The State of Madhya Pradesh has recently set up a ‘Ministry of Happiness’ (Rajya Anand Sansthan). Among other initiatives, it has trained 200 volunteers to spread the practice of inner listening in government offices. ‘I had learnt about inner listening at Asia Plateau and I wanted to take it to a larger group of people,’ says the State’s Additional Chief Secretary, Iqbal Singh Bains. He is one of 400 members of India’s civil service elite who have taken part in programmes on Ethics in Public Governance at Asia Plateau, organised by the IC Centre for Governance in Delhi.
Asia Plateau traces its origins to 1963, when Rajmohan Gandhi, a grandson of the Mahatma and now a well-known historian and author, led a ‘March on Wheels’ for a ‘clean, strong, united India’. It crossed eight states, and sparked a huge amount of interest, especially among young people. Out of the follow-up came the invitation to set up a permanent IofC centre in Panchgani.

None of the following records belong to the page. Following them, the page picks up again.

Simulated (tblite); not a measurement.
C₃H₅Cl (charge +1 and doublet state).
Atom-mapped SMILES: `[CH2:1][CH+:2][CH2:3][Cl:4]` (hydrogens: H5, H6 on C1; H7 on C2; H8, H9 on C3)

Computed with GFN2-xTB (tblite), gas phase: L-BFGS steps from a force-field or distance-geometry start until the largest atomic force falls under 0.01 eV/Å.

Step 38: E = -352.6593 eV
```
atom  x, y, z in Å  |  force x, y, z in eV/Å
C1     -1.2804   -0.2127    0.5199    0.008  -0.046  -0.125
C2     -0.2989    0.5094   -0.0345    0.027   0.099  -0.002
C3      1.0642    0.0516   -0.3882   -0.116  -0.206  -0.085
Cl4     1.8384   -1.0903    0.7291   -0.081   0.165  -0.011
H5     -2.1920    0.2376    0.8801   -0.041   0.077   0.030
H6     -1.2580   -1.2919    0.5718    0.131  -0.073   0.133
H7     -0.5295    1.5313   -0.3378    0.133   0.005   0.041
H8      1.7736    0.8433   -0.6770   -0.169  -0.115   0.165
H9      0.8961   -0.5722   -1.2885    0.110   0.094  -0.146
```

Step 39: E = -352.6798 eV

Since then thousands of young people have come through the centre, and returned home to put what they have learnt into practice. Most of the 400 volunteers who come to Asia Plateau every year to run its courses and conferences first got involved in this way, and a series of programmes for young people from India and beyond runs through the year.
Every June, 200 young people come to Asia Plateau for an eight-day, Let’s Make a Difference, camp. Over 20 years ago Deepak Ajwani, editor of The Economic Times website, was one of the participants. ‘What I learnt has formed the bedrock of my personal life,’ he says. ‘These learnings are applicable in your daily life, and they make a difference.’